Fullwidth - Halfwidth Characters
In CJK (Chinese, Japanese and Korean) computing, graphic characters are traditionally classed into fullwidth and halfwidth characters. With fixed-width fonts, a halfwidth character occupies half the width of a fullwidth character, hence the name.
In the days of computer terminals and text mode computing, characters were normally laid out in a grid, often 80 columns by 24 or 25 lines. Each character was displayed as a small dot matrix, often about 8 pixels wide, and an SBCS (single byte character set) was generally used to encode characters of western languages.
In Unicode, if a certain grapheme can be represented as either a fullwidth character or a halfwidth character, it is said to have both a fullwidth form and a halfwidth form.
Halfwidth and Fullwidth Forms is the name of Unicode block U+FF00–FFEF, the last of the Basic Multilingual Plane excepting the short Specials block at U+FFF0–FFFF.
Source: Wikipedia
Why use them in AncientGreek? ^
Legacy Ancient Greek encodings (such as Beta Code and SPIonic) use ASCII characters (English letters, punctuation marks etc.) to represent AncientGreek text. Furthermore, SPIonic uses numbers (0-9) to represent AncientGreek punctuation marks. This means that documents written in any of these legacy Ancient Greek encodings simply cannot contain English text (or any text using ASCII characters), because that would be interpreted as Ancient Greek text.
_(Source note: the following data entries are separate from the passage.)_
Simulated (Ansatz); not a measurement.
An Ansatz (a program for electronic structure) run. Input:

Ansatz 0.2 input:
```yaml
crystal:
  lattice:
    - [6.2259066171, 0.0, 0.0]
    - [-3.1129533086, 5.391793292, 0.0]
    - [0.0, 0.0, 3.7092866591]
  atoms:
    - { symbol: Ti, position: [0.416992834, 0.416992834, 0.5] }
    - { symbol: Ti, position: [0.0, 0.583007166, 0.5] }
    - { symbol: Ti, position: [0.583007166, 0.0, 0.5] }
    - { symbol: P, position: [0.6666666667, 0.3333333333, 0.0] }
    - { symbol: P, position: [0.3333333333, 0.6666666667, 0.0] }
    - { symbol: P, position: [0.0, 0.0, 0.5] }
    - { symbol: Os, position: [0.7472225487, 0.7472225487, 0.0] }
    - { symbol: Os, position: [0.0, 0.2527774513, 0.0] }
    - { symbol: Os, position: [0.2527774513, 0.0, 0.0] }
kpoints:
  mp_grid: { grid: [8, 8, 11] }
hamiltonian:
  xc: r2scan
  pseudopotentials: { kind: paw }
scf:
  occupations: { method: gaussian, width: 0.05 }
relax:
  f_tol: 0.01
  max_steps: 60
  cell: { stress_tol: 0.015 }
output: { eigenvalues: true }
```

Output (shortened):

The problem is much more intense when trying to convert Unicode text to any of these legacy Ancient Greek encodings, since ASCII character usually is present (for example the Editor's name). Converting such text would result to irrecoverably destroying that ASCII written English text.
The only solution is to "disguise" ASCII characters (English text) so that any conversion will not affect them. This is where fullwidth and halfwidth characters come in. Coverting ASCII characters (English text) to fullwidth / halfwidth characters before converting Ancient Greek text to Beta Code or SPIonic (or any other legacy encoding), would preserve them in a state that's still readable as you can see on the following picture.
The first line is written in normal (ASCII) characters and the second one is converted to fullwidth characters.
What fonts to use ^
When text is converted to fullwidth characters, LibreOffice / OpenOffice tries to find a font that can display the code-points inserted. Whether it succeeds or not depends on the fonts installed and made available to it.
If it does succeeds, then one would get something like the picture above. If it does not, then one would get something like this:
If this is the case, one has to install a suitable font.
For example, in a freshly installed Debian Linux box, no suitable font is available by default. A search for "CJK" and "font" returns the package called "ttf-wqy-zenhei". After installing it and restarting LibreOffice / OpenOffice, the problem is resolved.
The following table shows what I have found out about CJK fonts availability on the Operating Systems supported by AncientGreek.
O.S. | Font Name | Works |
---|---|---|
Windows XP SP3 | Arial Unicode MS | Manual install |
Windows 7-8-8.1/10 | SimSun/Source Han Sans CN Regular | Automatically |
Debian Linux | WenQuanYi Zen Hei | Manual install |
Debian sid | AR PL SungtiL GB | Manual install |
Mac OS | Arial Unicode MS | Automatically |
How it works ^
As already mentioned before, fullwidth characters come handy only when converting Unicode text to a legacy AncientGreek encoding (Beta Code, SPIonic, etc.).
The text to be converted is checked for ASCII characters (English text) and if found it will first be converted to fullwidth characters, and then the legacy Ancient Greek encoding will be performed.
When converting legacy encoded text to Unicode, an extra conversion occurs after the main conversion; all fullwidth characters are automatically converted back to Unicode.
Fullwidth - Halfwidth Characters conversion dialog ^
AncientGreek provides a way to manually convert ASCII characters to halfwidth-fullwidth characters (and vise-versa), through its relevant dialog (shown bellow), which can be opened from the "AncientGreek Menu / Legacy encodings / Half/Fullwidth Characters" or by clicking the icon on the secondary toolbar.
The dialog on Debian Linux
Available options:
- All characters
All the characters handled by this function: ASCII characters (U+0020 – U+007E), that is letters and numbers, quotation marks and brackets etc., plus the cent (¢ - U+00A2) and pound (£ - U+00A3) signs and both guillemots (« - U+00AB and » - U+00BB). - Letters (a-z and A-Z)
- Numbers (0-9)
- Other characters
All characters handled by this function, excluding letters and numbers. - Specific characters
When this option is selected, the "Characters" input box is enabled, making it possible to insert any character. If the conversion of any character inserted here is not possible, the character will be ignored.
When the "Halfwidth-fullwidth characters to ASCII" option is checked, a reverse conversion will be performed. This is actually redundant, since any Legacy Encoding conversion to Unicode will perform the said action by default.